Tuesday, July 19, 2011

Parlez-vous Francais?


Not quite sure where to start, but these last few days have been a bit rough around the edges.  I now have an appreciation for how little French I really know, and that is humbling, and makes my day-to-day-interactions, well, ripe with opportunity. 

I am trying my best to continue to speak French with the shop-keepers and, for the most part, they are very helpful in this regard.  The women in the boulangerie have taught me the words for sliced bread, change from my purchase and some of the different types of bread.  The farmers in the outdoor market have helped me to learn the words for a bunch of fresh herbs and free-range eggs.  The people in the super-markets have taught me about my grocery cards and other more official shopping categories. 

And my landlady, my poor landlady, has helped me to learn some amenities and plumbing words right off the bat.  I have never ached so much for an iron, nor was so happy to see one, as this afternoon.  And who knew that the word for drain was tuyau – that doesn’t even sound like a word to me!

And the conjugations, oh the conjugations, of all my verbs in all of their various tenses.  Let’s just say that it was enough impetus to get me to sign up for a two-week language course.  It is even better than the Alliance Francaise in Toronto in that the students come from so many different parts of the world that it is actually easier to try to communicate in French during the break than in other languages. 

It turns out that some people have the easy facility of plowing through sentences and others, like me, get caught up in the grammar of the situation and are very halting and plodding.  Put into a grammatical exercise I can work my way through in my own time.  But the speed and facilty of my thoughts are so much faster than the speed and agility of my language ability that I stop and start and stutter.  No wonder my landlady continues to want to switch to English. 

I don’t think I have always been this way, but I am more hesitant here in Aix than I have been in other foreign language environments.  Maybe I have heard too much about how proper the French like their speech, or maybe I am just a bit overwhelmed by the desire to help my family settle in comfortably. Or maybe it is just me being older.  But I am hoping that I can push through this little block I am feeling and dive back into embracing all the moments of my day, instead of pondering the mistakes that come on an almost minute-ly basis.  The inner critic is the harshest one. 

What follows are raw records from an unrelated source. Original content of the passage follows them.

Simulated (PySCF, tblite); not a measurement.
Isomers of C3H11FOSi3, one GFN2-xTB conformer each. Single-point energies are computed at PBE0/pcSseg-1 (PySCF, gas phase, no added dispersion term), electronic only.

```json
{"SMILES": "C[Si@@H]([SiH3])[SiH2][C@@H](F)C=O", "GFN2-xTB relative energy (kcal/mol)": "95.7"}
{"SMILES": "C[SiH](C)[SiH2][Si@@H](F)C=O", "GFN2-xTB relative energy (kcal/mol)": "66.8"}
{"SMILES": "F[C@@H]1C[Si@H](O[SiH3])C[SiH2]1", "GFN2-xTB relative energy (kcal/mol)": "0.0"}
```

But, and this is a big but, I am making progress, even in this short time.  I find that words with which I can make a connection all of a sudden start to pop up in other places, simply because I now notice them.  In Vauvenargues last week I looked up the word “carrefour,” which means crossroads and both it, and the word “chemin” appeared in the article that I hope to present to my French class next week.  And I have to admit that for the girl who could not understand almost a single dialogue in many of her previous French classes, I am getting much more of the casual conversation than I would have anticipated.  Accent, still terrible, worry, still present, but desire and sheer stubbornness still reigns strong. 

1 comment:

  1. Hang in there! It has been such a short time to put such pressure on yourself to grasp so much. The French will love you or leave you so just embrace those that love you.